Honey Banana Bread landed on the menu unexpectedly. Wheels set the quart jar of thick amber liquid on the kitchen counter. Organic honey sold by the grandfather of a fellow employee. A quart jar!!!! That is more than we’ve used in the last five years total!!! A quick taste showed that it had a pleasant flavor, but not at all like the honey in the little squeezy bear. Well – love me a challenge (and Wheels is really good at bringing them on!) I hit the search engines.
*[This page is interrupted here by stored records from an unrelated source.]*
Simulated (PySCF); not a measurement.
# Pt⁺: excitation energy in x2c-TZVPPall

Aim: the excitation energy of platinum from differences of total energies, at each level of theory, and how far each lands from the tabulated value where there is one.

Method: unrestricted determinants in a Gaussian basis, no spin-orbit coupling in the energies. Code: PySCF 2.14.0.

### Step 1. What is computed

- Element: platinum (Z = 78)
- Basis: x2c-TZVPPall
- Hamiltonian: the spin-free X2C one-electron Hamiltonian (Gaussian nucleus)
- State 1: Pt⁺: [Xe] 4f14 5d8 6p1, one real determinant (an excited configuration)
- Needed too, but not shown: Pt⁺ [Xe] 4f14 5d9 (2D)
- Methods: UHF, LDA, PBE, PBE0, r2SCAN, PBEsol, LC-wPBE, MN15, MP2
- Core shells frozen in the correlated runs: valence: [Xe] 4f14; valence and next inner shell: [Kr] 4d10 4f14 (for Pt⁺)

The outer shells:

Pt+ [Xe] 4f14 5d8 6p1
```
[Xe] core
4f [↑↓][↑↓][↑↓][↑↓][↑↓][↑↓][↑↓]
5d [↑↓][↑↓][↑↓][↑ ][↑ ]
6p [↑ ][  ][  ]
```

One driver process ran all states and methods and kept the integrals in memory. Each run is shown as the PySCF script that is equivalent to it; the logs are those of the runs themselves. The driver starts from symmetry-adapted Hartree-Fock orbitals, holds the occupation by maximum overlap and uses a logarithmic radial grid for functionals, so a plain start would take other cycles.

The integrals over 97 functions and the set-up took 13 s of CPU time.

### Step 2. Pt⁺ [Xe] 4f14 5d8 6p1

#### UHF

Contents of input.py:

According to honey.com, the website of the National Honey Board, “The 60,000 or so bees in a beehive may collectively travel as much as 55,000 miles and visit more than two million flowers to gather enough nectar to make just a pound of honey! The color and flavor of honey differ depending on the bees’ nectar source. . .”. The darker the honey, the more “robust” the flavor. Marveling, at all the time and energy that went into making a quart of honey, I was briefly sidetracked by the freebies on the site. They also have recipes, and one of them, inspired me to narrow my search down to banana bread. An inspiration furthered fueled by the slightly darkened bananas in the dining room fruit bowl.
Banana bread is a particularly personal recipe. And I didn’t have the whole wheat flour on hand that most recipes seem to think went with honey. Honey has 17 carbs per tablespoon, 5 more than a tablespoon of sugar. But it is also sweeter, meaning less is needed so the end result of choosing one vs the other is about the same. Some recipes called for both! Finally— yep – I took a bit from this recipe and a bit from that and mooshed them together! And the results were pretty tasty, if I do say so myself. But most of the credit goes to the honey flavor.
A couple of cautionary notes about banana bread: 1) Turn the oven on before making the recipe so it is preheated. I flake over this step on a lot of recipes, but it is important here. Grease your pans right after you turn the oven on. Getting the bread in the hot oven right away is important. 2) Mix the dry ingredients together before stirring them into the wet ingredients, so they are evenly distributed. You can do this by dumping them all in a pile on top of the wet ingredients and gently stirring them together before pulling in the wet ingredients. OR by mixing them together in another bowl before adding. These two notes are for the same reason. The leavening agent – baking soda- begins to work as soon as it gets wet in this recipe. You want the result to make the bread light as it bakes. Wasting the leavening power as the bread sets on the counter waiting for you to preheat, grease or stir it away makes a heavy, doughy product.
I also know most recipes say to bake this size recipe in a single 9×5 greased pan for 50-65 minutes. For me, most of the time this results in underdone loaves and big slices that I usually cut in half. I prefer smaller slices and a shorter baking time. With less batter in the pan, I also think the loaf bakes more evenly. If you want the bigger slice – be my guest! And nuts are another banana bread particular – at least in our house. Bytes will eat walnuts from the bag, but putting those same nuts in a recipe is a guarantee it will never cross his lips and sometimes, that’s a good thing. Do you know how much a big guy can inhale in a day?? Sometimes a few well placed nuts is a survival strategy. I digress – some people like nuts, some don’t. I had about a half cup of toasted walnuts that I tossed in one half of the dough – yum.
Eat plain, with a bit of butter or whipped cream cheese. Two loaves will yield about 36 half inch thick slices about 11 carbs each.
This recipe was featured at Kristen’s Creations and mentioned at Petite Hermine. Thank you!
- 2 cups flour
- 1 teaspoon baking soda
- ¼ teaspoon salt
- 1 teaspoon cinnamon
- ½ cup applesauce, sugar free or no sugar added
- ¾ cup honey
- 2 eggs
- 3 ripe / overripe bananas, mashed
- Preheat oven and lightly grease two 9×5 inch loaf pans.
- Mix together applesauce and honey.
- Mash bananas. Overripe bananas work well for this purpose.
- Add bananas and eggs to applesauce and honey mixture and mix until well blended.
- Add flour, baking soda, cinnamon and salt at the same time – do NOT stir ingredients in one at a time. Mix just until dry ingredients are moistened.
- Divide batter evenly between the two prepared pans.
- Bake at 350 degrees for 30-40 minutes, until a toothpick inserted into the center of the loaf comes out clean.
- Let bread cool 5-10 minutes in the pan and then turn out onto a wire rack.